In chess, doubled pawns are two pawns of the same color residing on the same file. Pawns can become doubled only when one pawn captures onto a file on which another friendly pawn resides. In the diagram, the pawns on the b-file and e-file are doubled. The pawns on the e-file are doubled and isolated.
In most cases, doubled pawns are considered a weakness due to their inability to defend each other. This inability, in turn, makes it more difficult to achieve a breakthrough which could create a passed pawn (often a deciding factor in endgames). In the case of isolated doubled pawns, these problems are only further aggravated. Several chess strategies and openings are based on burdening the opponent with doubled pawns, a strategic weakness.
There are, however, cases where accepting doubled pawns can be advantageous because doing so may open up a file for a rook, or because the doubled pawns perform a useful function, such as defending important squares. Also, if the opponent is unable to effectively attack the pawns, their inherent weakness may be of little or no consequence. There are also a number of openings that accept doubled pawns in exchange for some prevailing advantage, such as the Two Knights Variation of Alekhine's Defence.
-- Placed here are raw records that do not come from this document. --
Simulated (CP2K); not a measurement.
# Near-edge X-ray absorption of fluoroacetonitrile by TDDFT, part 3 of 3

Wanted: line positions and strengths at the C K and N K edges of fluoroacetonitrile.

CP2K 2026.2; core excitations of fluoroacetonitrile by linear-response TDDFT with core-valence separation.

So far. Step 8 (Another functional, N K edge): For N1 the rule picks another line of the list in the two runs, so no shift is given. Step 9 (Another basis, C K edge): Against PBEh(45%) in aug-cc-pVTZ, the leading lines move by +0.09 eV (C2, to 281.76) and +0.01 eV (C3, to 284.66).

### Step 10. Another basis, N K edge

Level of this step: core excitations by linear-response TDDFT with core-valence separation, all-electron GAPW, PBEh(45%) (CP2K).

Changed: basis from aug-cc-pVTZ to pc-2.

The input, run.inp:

It is possible to have tripled pawns (or more). The diagram shows a position from the Lubomir Kavalek versus Bobby Fischer game in the 1967 Sousse interzonal. The pawns remained tripled at the end of the game on move 28 (a draw).
Quadrupled pawns occurred in the game Alexander Alekhine versus Vladimir Nenarokov in 1907, in John van der Wiel versus Vlastimil Hort in 1981, and in other games. The longest lasting case of quadrupled pawns was in the game Kovacs versus Barth in 1994, lasting 23 moves. The final position was drawn, demonstrating the weakness of the extra pawns (see diagram).